Leading Othello engines such as NTest or Zebra use pattern tables to statically evaluate a position (see references). For instance, each row, by itself, will produce such a pattern. Symmetrically, every column will also produce a pattern. Diagonals and certain regions around the corners create patterns as well.

Each of these patterns have an associated "goodness" value depending on the stage of the game (certain patterns in fact have very different values in the beginning of the game versus the end of the game). The engines extract all the relevant patterns from the board, and then sum up their corresponding "goodness" values from the pattern database*.

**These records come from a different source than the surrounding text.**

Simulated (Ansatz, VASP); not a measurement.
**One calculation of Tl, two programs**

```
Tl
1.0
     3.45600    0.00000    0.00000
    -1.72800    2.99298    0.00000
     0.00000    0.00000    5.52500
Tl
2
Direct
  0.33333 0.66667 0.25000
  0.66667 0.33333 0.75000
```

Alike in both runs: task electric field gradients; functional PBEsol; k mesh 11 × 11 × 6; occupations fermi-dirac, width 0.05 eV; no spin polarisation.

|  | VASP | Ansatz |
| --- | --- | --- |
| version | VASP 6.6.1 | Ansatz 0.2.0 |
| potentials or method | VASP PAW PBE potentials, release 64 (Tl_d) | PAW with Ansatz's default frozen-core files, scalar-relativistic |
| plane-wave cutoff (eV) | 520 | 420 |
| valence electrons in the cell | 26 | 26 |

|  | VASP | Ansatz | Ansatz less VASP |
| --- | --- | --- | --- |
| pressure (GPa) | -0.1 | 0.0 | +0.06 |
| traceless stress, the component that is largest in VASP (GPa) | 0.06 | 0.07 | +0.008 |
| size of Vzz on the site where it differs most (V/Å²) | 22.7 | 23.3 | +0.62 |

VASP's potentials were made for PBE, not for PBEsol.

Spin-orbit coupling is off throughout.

The following figure shows how a column pattern and a diagonal pattern slice through the position (note: this position, with White to move, is a relatively balanced one). Both patterns are bolded. Dots indicate empty positions in the patterns.


B
BB.
. BBWW
BWBWWW
WWBBWB
WBWBB
BBWB
B..

The highlighted secondary diagonal pattern is .WBWW.,with the dot representing an empty space. Similarly, the highlighted column pattern is B.WWWBW.. Because each of the 64 board position in Othello can be Empty (.), White (W), or Black (B), a pattern is essentially a base 3 number, with one digit per board position. A row has 8 positions, thus there are at most 3 to power 8  = 6561 possible patterns. I am saying at most because some patterns are clearly not possible (e.g., a center column, D or E, with the middle positions, 4 or 5, empty). Nonetheless, the pattern space is sufficiently dense that the base 3 representation provides an excellent space/encoding overhead trade-off.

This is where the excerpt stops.